This is a garden variety slip and fall case, a common law tort.

It occurred in a jail and it caused bodily injury to a prisoner.

It was said to have occurred due to the simple negligence of a deputy sheriff leaving a pillow and some newspapers on the stairs used by the prisoner.

We wish today to address by way of argument two points.

Our first point is that an act of simple negligence by a deputy sheriff causing unintended bodily injury should not constitute a deprivation of liberty in the constitutional sense.

Our second point is that even if an act of simple negligence constitutes a deprivation in the constitutional sense, a state law defense such as the defense of sovereign immunity, does not violate due process when it operates to preclude recovery.

We believe that the Petitioner here has assumed that as a prisoner his interest in freedom from personal injury is a liberty interest that is protected by the Due Process Clause and we believe that this assumption of his is based largely upon the fact of his incarceration.

As a result of his incarceration, he believes that a special duty is owed to him to keep him absolutely free of tortious injury.

He argues that an act of simple negligence by a deputy sheriff in this case constitutes a deprivation of this liberty interest and he argues that there is, in fact, an absolute state defense of sovereign immunity such that no state recovery would be allowed, therefore, he has concluded that this deprivation has occurred without due process of law.

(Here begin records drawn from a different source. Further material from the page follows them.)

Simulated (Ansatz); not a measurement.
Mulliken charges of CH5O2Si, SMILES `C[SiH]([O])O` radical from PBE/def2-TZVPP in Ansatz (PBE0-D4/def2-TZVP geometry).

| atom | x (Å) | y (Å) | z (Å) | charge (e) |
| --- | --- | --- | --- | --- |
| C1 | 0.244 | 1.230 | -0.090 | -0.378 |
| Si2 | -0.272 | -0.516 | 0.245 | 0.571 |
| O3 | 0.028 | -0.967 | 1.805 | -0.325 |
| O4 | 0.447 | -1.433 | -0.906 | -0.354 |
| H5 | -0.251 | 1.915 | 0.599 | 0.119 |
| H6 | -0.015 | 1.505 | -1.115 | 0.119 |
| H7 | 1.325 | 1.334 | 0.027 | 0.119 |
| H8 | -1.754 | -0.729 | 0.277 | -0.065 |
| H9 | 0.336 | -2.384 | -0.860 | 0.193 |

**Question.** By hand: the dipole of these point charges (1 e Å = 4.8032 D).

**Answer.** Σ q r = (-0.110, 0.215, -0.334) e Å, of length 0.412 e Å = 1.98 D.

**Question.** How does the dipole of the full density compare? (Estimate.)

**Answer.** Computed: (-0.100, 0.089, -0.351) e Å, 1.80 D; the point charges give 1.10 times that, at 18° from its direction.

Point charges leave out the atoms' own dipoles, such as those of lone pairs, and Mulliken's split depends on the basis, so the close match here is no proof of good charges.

We submit that if the Petitioner’s basic argument is accepted, almost any negligent tort that is committed by a guard or a deputy sheriff, depending on the availability of a state tort remedy, could be considered a deprivation of a liberty interest without due process of law.

For example, if a prison guard or a deputy sheriff could have an automobile accident resulting from his simple negligence when he is taking a prisoner to or from court for a hearing, if an injury has occurred to that prisoner and there is no adequate state remedy, then it can be said that a deprivation of a liberty interest has occurred in that set of facts.

John Paul Stevens:

May I ask whether there is an adequate state remedy in your hypothetical?

James Walter Hopper:

Justice Stevens, I am assuming in the hypothetical I just proposed that there would not be a state remedy.

John Paul Stevens:

You are just assuming it for the hypothetical.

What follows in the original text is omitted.